The Easter Bunny stores his distribution data in SQL Server, not Access; read why!

Posted by Andy Brown on 30 March 2012 | 1 comment

Why the Easter Bunny uses SQL Server, not Access

I've blogged previously on why Santa doesn't use Microsoft Project.  Continuing the seasonal theme, here's why the Easter Bunny doesn't use Access, preferring to store his data in SQL Server instead.

The Easter Bunny

The Easter Bunny holding two of his many deliveries.

 

Speed of Access

There are a lot of children in the world, and a lot of Easter Eggs to deliver.  The Easter Bunny tried using Access, but found that once he got beyond about 100,000 records queries started to run fairly slowly.

Robustness

The Easter Bunny got a bit tired of having to solve problems with Access databases.  He found that repairing a database rarely solved the problem, and instead ended up having to:

  1. Create a new database; then
  2. Import all of the objects from the old database into the new one.

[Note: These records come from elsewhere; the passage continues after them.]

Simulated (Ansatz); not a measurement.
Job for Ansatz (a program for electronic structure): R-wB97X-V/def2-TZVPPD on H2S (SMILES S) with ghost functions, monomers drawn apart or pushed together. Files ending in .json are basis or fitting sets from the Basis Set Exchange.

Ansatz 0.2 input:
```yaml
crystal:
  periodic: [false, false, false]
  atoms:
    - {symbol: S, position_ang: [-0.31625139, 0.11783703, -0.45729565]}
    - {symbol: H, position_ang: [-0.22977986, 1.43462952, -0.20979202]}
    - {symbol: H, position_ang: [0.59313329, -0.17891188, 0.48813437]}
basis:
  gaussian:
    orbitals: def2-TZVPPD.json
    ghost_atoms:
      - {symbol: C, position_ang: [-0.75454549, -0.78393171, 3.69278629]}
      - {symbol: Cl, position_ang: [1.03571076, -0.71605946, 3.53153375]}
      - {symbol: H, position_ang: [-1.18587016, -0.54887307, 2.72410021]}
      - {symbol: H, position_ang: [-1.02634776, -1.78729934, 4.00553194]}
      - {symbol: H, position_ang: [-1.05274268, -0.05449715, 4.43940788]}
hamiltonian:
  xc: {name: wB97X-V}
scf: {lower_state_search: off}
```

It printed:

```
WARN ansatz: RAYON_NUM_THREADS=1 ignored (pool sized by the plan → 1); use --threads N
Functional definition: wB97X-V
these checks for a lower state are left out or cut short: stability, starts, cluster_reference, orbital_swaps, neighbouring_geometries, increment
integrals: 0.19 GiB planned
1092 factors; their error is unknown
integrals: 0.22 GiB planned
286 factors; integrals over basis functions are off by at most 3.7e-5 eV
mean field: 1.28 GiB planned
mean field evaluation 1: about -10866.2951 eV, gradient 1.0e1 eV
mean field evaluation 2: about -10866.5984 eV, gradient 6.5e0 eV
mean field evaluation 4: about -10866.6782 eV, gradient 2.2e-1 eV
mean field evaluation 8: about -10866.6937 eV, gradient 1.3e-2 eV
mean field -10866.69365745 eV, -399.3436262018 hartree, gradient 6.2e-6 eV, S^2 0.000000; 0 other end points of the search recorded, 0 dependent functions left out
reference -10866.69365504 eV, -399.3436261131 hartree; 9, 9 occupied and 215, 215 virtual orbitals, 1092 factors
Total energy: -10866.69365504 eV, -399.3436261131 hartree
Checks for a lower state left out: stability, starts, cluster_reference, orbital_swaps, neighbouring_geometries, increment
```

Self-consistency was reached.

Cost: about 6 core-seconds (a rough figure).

By contrast, SQL Server is ultra-reliable!

Multi-User Access

Whisper it, but the EB doesn't work alone: he has an army of helpers (primarily pixies and elves) to help out.  When they all go online at once, Access just can't cope; Access is fine for a small number of simultaneous users, but not for large groups.  Search for When to Migrate from Microsoft Access to Microsoft SQL Server for a Microsoft article on this.

 

What next in this series?  Why the Abominable Snowman doesn't use PowerPoint? 

 

Comments on this blog

This blog has one comment:

Comment added by smhn on 19 April 2012 at 15:18 GMT
hi... long time reader....

I have an Access db with a few million records in it .. alright, it's just a table with a few million records in it and I just did that because Excel couldn't handle it .. up to now, I was OK with the whole thing because its sole function was filtering data based on simple criteria .. 
 
But now, I need to do functions like sumif, countif and average on it ...i.e. the number of time a code has been repeated in a column, or (considering that each code has a corresponding amount) the sum of every occurance of the code... how can I achive that in Access? ... 

I'm a beginner in Access, but fairly good with Excel .. so, bear with me .. thx...
Reply from Andy Brown (blog author)
There are 3 ways to do this. Firstly, use functions like DSUM and DCOUNT - however, with a few million records these notoriously slow functions will be unusable. A second method might be to create grouping and totalling queries (see http://www.fontstuff.com/access/acctut04.htm for example for how to do this) - but with that many records, it will run slowly. For a few millions records, the only practical solution I would have thought is to upsize the database to SQL Server, the write SQL statements using GROUP BY clauses to interrogate the table - but this will mean learning a bit of SQL. Alternatively, you could use the view designer in SQL Server Management Studio, which is like the query designer in Access. Good luck!